Bhagavagd Gita - Session 21- Track 2101

We had finished the 5th chapter last time; and 6th chapter we had already started earlier and we had finished the first four verses of the 6th chapter.

Now the 5th verse is one of the most important verses in the Bhagavad Gita. You might say it is the key to the entire yogic effort, which is described in the Bhagavad Gita, it says:

uddhared ātmanātmānaṁ nātmānam avasādayet |
ātmaiva hy ātmano bandhur ātmaiva ripur ātmanaḥ ||5|| (VI)

In simple translation, it means: “One should raise the self by the self, one should not allow the degradation of the self; the self itself is the friend of the self; the self itself is the enemy of the self.”

Now, this statement may seem to be somewhat unintelligible: how is the self the friend of the self? How is the self the enemy of the self? And what do you mean by saying that one should raise oneself by the self and one should not lower the self by the self? This means that there is a concept of double self; the self which double: there is the higher self, and there is the lower self in us. Now, this statement is again needs to be studied in the context of two others statements, which have come earlier.

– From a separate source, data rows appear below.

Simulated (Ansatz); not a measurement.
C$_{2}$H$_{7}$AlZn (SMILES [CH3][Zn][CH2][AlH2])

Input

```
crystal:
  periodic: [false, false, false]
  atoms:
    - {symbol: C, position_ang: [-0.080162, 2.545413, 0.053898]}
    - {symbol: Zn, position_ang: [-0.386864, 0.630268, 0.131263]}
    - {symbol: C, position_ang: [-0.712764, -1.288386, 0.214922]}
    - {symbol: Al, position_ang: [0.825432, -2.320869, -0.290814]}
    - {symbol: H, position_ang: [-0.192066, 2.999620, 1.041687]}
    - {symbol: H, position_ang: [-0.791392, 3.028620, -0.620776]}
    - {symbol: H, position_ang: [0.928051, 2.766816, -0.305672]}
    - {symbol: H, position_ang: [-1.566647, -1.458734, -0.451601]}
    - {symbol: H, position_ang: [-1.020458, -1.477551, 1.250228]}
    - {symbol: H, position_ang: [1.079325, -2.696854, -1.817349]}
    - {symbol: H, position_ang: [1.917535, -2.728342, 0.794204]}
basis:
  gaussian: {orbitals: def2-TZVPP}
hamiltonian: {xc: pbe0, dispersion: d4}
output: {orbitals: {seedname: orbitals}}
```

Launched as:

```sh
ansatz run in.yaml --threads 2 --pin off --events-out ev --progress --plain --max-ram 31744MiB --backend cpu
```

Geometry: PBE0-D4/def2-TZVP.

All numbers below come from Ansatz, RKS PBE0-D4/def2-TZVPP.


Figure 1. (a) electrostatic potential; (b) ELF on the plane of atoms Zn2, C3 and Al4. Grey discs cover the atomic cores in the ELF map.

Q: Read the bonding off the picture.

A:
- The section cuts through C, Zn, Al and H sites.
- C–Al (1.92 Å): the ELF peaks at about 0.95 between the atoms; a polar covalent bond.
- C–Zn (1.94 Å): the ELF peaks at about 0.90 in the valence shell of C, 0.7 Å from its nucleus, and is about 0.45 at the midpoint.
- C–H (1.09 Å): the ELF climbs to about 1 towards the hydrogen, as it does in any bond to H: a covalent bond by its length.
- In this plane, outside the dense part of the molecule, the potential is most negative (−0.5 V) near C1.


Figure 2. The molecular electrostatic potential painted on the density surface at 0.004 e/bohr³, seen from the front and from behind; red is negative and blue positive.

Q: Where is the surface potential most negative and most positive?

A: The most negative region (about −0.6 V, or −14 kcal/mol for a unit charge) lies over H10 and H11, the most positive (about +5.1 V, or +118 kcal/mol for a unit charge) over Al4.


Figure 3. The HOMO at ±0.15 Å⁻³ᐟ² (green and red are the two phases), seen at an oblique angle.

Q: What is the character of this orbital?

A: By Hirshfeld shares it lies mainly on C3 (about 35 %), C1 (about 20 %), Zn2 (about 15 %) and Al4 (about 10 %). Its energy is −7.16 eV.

If you open the chapter n°3, and see the verse n°28, there is one phrase: guṇā guṇeṣu vartanta. This one sentence, one phrase is a very important phrase in the context of this particular verse: guṇā guṇeṣu vartanta. Now, the word guṇā is usually used in the term of Prakriti; because the theory is that Prakriti consists of three Gunas: triguṇātmāka prakṛti: the Prakriti is triguṇātmāka, it has got Sattwa, Rajas, and Tamas. So, it simply says that Prakriti is active everywhere, and in this Prakriti, the qualities work among the qualities; the Gunas work among the Gunas; the whole world is nothing but activities of the three Gunas: Sattwa, Rajas, and Tamas. There is nothing more than this in all this Prakriti: this would be one of the meanings of this statement.

Now, this seems to be further re-affirmed in the same chapter, when you come to verse n°33. There, there is a full sentence:

prakṛtiṁ yānti bhūtāni nigrahaḥ kiṁ kariṣyati || (III, 33)

All the creatures are ruled by Prakriti; nigrahaḥ kiṁ kariṣyati, suppression: of what avail the suppression be? nigrahaḥ kiṁ kariṣyati, everything is moved by Prakriti, this whole movement of suppression, how will it be of any use? Elsewhere it is also said that even the Jnani gets impelled by the speed of the Gunas, of the Prakriti.

Now if you read the Bhagavad Gita only in the light of these two or three statements, then, this statement coming in chapter n°6 may seem to be a contradiction. If Prakriti alone is active, and any movement of control is of no avail, then the question is: how is one to raise oneself by oneself? Because raising oneself implies control, implies doing something other than what Prakriti wants us to do, and going beyond it. If you want to raise yourself, then, whatever is happening by the force of Prakriti, you have to raise it. So, it may seem that if the Bhagavad Gita says:

prakṛtiṁ yānti bhūtāni nigrahaḥ kiṁ kariṣyati, and if this is the ultimate statement of the Bhagavad Gita, then this may be unacceptable; and there may be a contradiction between the two. And that is why some people who don’t read the Bhagavad Gita as a whole, they say that Bhagavad Gita has some inner contradictions: once you state this and then now you state this! But the Bhagavad Gita has to be studied as a whole; and this is what we have to repeat again and again. The Bhagavad Gita is an exposition of a teaching, which is very large, and it is and exposition which is done step by step.